She sees economic growth and workforce development as intertwined, because the city needs businesses to help it thrive, and those businesses need workers, particularly young people. 

“We have to continue to support small business development within our urban core but also attract new businesses to show that the bigger metropolitan area is a desirable economic hub, not just a service center,” Schwartz Mette said, pointing to downtown Bangor’s revitalization as an example. 

In addition, the City Council should act as a “guiding force” to coordinate area social service agencies and organizations addressing homelessness so they work together on solutions like amending city policies that hamstring development and developing programs to help homeowners with rising housing costs, Schwartz Mette said. 

“We know that housing affordability and availability is tied to the economic viability of a community,” she said. “I think local government, in particular, can and should work on making the housing development process more efficient.”

Rick Fournier

Council Chair Rick Fournier. Credit: Linda Coan O'Kresik / BDN

Fournier, the current council chair and a retired commercial lender who has served on the council since 2019, said he would continue leading the city to partner with the U.S. Department of Housing and Urban Development and the state to build more affordable housing in Bangor. 

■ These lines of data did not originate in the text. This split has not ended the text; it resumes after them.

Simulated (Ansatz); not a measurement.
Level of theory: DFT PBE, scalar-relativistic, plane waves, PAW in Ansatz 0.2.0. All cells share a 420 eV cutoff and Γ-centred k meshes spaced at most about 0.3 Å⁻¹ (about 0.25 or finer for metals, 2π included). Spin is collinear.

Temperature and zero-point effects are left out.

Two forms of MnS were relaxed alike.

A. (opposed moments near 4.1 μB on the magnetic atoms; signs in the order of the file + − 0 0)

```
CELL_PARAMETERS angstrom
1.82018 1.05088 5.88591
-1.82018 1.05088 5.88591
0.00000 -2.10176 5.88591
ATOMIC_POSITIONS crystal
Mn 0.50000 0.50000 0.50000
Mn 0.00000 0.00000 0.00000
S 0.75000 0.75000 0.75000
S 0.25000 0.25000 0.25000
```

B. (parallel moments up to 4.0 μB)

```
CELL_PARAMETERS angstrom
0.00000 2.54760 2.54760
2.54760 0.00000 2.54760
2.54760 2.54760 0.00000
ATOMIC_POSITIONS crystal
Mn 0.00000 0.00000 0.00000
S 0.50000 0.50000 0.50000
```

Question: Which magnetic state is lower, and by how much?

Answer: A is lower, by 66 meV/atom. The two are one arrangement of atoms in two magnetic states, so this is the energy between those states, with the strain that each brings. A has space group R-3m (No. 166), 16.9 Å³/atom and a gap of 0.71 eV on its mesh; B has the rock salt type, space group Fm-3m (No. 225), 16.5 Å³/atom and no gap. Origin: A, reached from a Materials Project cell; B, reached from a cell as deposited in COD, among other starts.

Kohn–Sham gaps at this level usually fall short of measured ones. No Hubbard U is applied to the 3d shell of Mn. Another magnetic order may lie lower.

The council met with HUD officials on Tuesday, a day after the Bangor Daily News published an article about the city’s lack of a strategy to curb rising homelessness.

Though the meeting didn’t end with any specific next steps, Fournier said he was hopeful plans to build more affordable housing, with state and federal help, would materialize in the near future, especially after the planning board approved two 60-unit subdivisions that night. 

He also touted the City Council’s role in brokering an agreement that returns 36 percent of property taxes to an organization that bought the historic schoolhouse building on Harlow Street last year with plans to add affordable units and rehab others. Fournier also highlighted the council’s recent action to make more help available through a program that helps low-income homeowners pay down payments and closing costs when they buy a home in Bangor.    

“It should all help, it just takes time,” Fournier said. “You can’t build overnight.” 

Fournier also said he would continue to advocate for the city to spend some of its $20.4 million in congressional American Rescue Plan Act funding to hire a housing specialist to help residents find housing by liaising with rental agencies, service organizations and other city offices.

Dan Tremble 

Dan Tremble is pictured after being selected as the new Bangor City Council chairman on Nov. 9, 2020. Credit: Natalie Williams / BDN

Tremble, who owns Fairmount Market in Bangor and served on the council from 1999 to 2005 before he was elected again in 2016, said the growing homeless population was a “humanitarian crisis” that warranted immediate attention. 

He said he’d encourage the city’s burgeoning partnership with HUD and advocate for state authorities to continue discussing the issue with Bangor, as the number of people seeking housing and services had become too large for any one municipality to address on its own. 

“I don’t have an easy solution to tell you, but I think as long as we stay focused on it, and keep talking about it, I think we’ll get enough people involved and we’ll come up with some solution,” he said. 

The housing crisis is too insurmountable for one city to tackle, Tremble said, but he hoped whoever succeeded outgoing community and economic development director Tanya Emery would have ideas for spurring new jobs and housing development. 

“We need more housing for everybody. For that we need more workforce housing,” he said. “We need more entry-level housing, more transitional housing for people that are homeless and need to get into [permanent] housing. So we just need more housing all around.”